3. The second dispute which is also common in all the appeals is regarding allowability of claim of deduction on account of payments to Master Card and VISA Card, the two international credit card companies who were non residents based in USA. The credit cards issued by the assessee bank were affiliated to VISA and Master Card, the two international agencies operating in these fields to facilitate credit card transactions of a large number of issuing banks. The two international agencies operated through highly advanced computer system which transferred data to and from the point where a credit card is issued in a shop or establishment to the central processing centre which may be based outside the India. The processing centres communicated with the member bank to confirm the validity of card, available credit etc. These agencies also provided customized software and hardware to the member bank to facilitate the process. These agencies charged the member bank for the various services provided. The amount charged depended upon the volume of transactions. The assessee during these years had made payments to these agencies on which no tax had been deducted at source. The AO therefore disallowed the claim of deduction on account of these payments under the provisions of section 40(a)(i). The said provisions as applicable in the relevant year are reproduced below as ready reference.

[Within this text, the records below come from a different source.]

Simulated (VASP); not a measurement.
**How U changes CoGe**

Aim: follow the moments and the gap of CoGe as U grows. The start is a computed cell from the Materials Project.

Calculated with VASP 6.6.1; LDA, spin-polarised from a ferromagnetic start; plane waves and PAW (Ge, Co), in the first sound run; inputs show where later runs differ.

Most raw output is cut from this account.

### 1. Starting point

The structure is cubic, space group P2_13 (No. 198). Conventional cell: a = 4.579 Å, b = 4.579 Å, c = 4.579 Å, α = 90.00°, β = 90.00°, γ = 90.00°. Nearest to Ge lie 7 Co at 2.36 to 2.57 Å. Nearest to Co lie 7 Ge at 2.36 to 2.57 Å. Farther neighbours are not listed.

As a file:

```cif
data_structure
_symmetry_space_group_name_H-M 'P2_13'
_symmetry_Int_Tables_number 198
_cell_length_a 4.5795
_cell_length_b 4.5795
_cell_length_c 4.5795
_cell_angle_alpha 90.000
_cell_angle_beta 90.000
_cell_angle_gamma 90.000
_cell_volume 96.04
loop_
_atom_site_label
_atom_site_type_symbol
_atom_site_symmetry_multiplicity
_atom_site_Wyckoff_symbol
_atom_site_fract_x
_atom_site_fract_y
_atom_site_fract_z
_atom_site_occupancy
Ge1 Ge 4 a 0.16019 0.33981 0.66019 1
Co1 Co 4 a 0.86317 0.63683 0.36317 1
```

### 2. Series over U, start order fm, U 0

“40(a)(i) any interest (not being interest on a loan issued for public subscription before 1st day of April 1938), royalty, fees for technical services or other sum chargeable under this Act which is payable outside India on which tax had not been paid or deducted under Chapter XVII B.
Provided that where in respect of any such sum tax had been paid or deducted under Chapter XVIIB in any subsequent year the sums shall be allowed as a deduction in computing the income of the previous year in which such tax had been paid or deducted.
Explanation – for the purpose of this sub clause
(A) royalty shall have the same meaning as in Explanation 1 to clause (vi) of sub section (1) of section 9.
(B) Fees for technical services shall have the same meaning as in Explanation-2 to clause (vii) of sub section (1) of section 9.
3.1 The assessee disputed the decision of the AO and submitted before CIT(A) that income arising on this account to Master Card and VISA was not taxable in India as these international agencies were not having any permanent establishment in India. The income had also arisen outside India. Therefore no tax was required to be deducted. CIT(A) however did not accept the contentions and observed that these US companies had acquired leased telephone lines in India and had also installed machinery and computers for their network in India without which it was not possible to provide the various services. These agencies were therefore, having permanent establishment in India through their networking computers and through leased telephone lines. Therefore the income received by them was taxable in India. CIT (A) accordingly confirmed the order of AO disallowing the claim of deduction on account of these payments as admittedly no tax had been deducted at source. Aggrieved by the decision of the CIT(A) the assessee is in appeal in all the three years.
3.2 Before us the Learned AR for the assessee argued that even if the income of Master Card and VISA was taxable in India no tax was required to be deducted in view of Article 26(3) of Double Taxation Avoidance Agreement (DTAA) between India and USA which protects the non residents against any discrimination vis-à-vis residents. It was pointed out that clause (3) of Article 26 would be applicable in case of the assessee as per which, expenditure on account of payments to non residents has to be allowed if the same was allowable if the payments were made to residents. It was pointed out that as per the provisions applicable for the relevant period, expenditure on account of payment to residents could not be disallowed on ground of non deduction of tax at source. The said Article 26(3) is reproduced below as a ready reference:
“Article 26(3):- Where the provisions of paragraph 1 of Article 19 (Associated Enterprises), paragraph- 7 of Article 11 ( interest) of paragraph- 8 of Article 12 (royalties and fees for included service) apply, interest, royalties and other disbursements paid by a resident to a Contracting State to resident of other Contracting State shall for the purposes of determining taxable profit of the first mentioned resident, be deductible under the same conditions as if they had been paid to a resident of first mentioned state.”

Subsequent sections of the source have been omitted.